UAM software uses the same buddy list interface as Sprint's Enterprise instant messaging software.
Sprint Communications Co. LP, which made its enterprise IM debut in April, is seeking to up the ante with the release next week of its Universal Application Messaging software.
UAM, which was previewed at Comdex this week, uses the same buddy list interface as Sprints Enterprise instant messaging software. But instead of providing presence information on other IM users, UAM provides access to applications via IM to mobile workers using handheld devices.
Universal Application Messaging UAM creates an "applications buddy list" where icons that represent applications can be added. Users can then query those applications in IM using natural language.
Sprint officials, in Kansas City, Mo., said the IM form factor is an effective way of accessing information through wireless devices, since the text messaging interface requires less bandwidth than a typical wireless Web browser would. Users will be able to access simple contact information from corporate directories as well as information from more complex applications, such as updates from inventory management applications, Sprint officials said. In addition, UAM will be able to receive IM or e-mail alerts from those applications, such as for inventory shortages.
Some configuration will be required to connect UAM with specific applications, Sprint officials said, though the company will provide services to assist customers in that regard. Sprint UAM can be used on any Java 2 Mobile Edition compatible handheld device as well as Palm OS devices, officials said. Support is also planned for PocketPC devices, Sprint officials said. Officials acknowledged that devices with particularly elegant interfaces like Handspring Inc.s Treo and Samsung Electronics Co. Ltd.s I-300 would be best suited for the service.
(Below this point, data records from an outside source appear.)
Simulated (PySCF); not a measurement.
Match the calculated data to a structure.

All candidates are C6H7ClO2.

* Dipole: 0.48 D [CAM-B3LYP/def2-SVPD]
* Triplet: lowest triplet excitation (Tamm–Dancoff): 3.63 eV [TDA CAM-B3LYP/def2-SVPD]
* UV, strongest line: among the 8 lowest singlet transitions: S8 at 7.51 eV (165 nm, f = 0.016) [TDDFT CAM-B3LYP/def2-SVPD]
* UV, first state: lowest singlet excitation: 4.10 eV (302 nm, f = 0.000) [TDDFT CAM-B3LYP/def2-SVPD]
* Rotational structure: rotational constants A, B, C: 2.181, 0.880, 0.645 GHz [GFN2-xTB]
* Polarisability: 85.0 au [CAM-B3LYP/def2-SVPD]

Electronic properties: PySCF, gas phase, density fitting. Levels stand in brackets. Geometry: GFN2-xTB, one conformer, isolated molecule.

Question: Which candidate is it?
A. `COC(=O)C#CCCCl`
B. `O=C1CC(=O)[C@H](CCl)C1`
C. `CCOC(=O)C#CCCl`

The UAM service features standard SSL encryption and Remote Authentication Dial-In User Service for user authentication and can support additional layers of security. It runs on 2G, 2.5G and 3G wireless networks.
Michael Sampson, analyst at Ferris Research Inc., in San Francisco, said Sprint UAM was another example of how IM is increasingly being integrated with business applications.
"It makes a lot of sense to have these [IM] capabilities available in the applications that people use on a moment-by-moment basis," Sampson said.
Sprints move should have an added benefit for wireless service providers.
"This will help Sprint drive mobile airtime, which will be good for the bottom line," Sampson said.
Salesforce.com Inc. announced similar technology last month
with its Airforce Wireless Edition. Sampson said other companies such as Vayusphere Inc. and ActiveBuddy Inc., are also focused on delivering information from business applications via IM.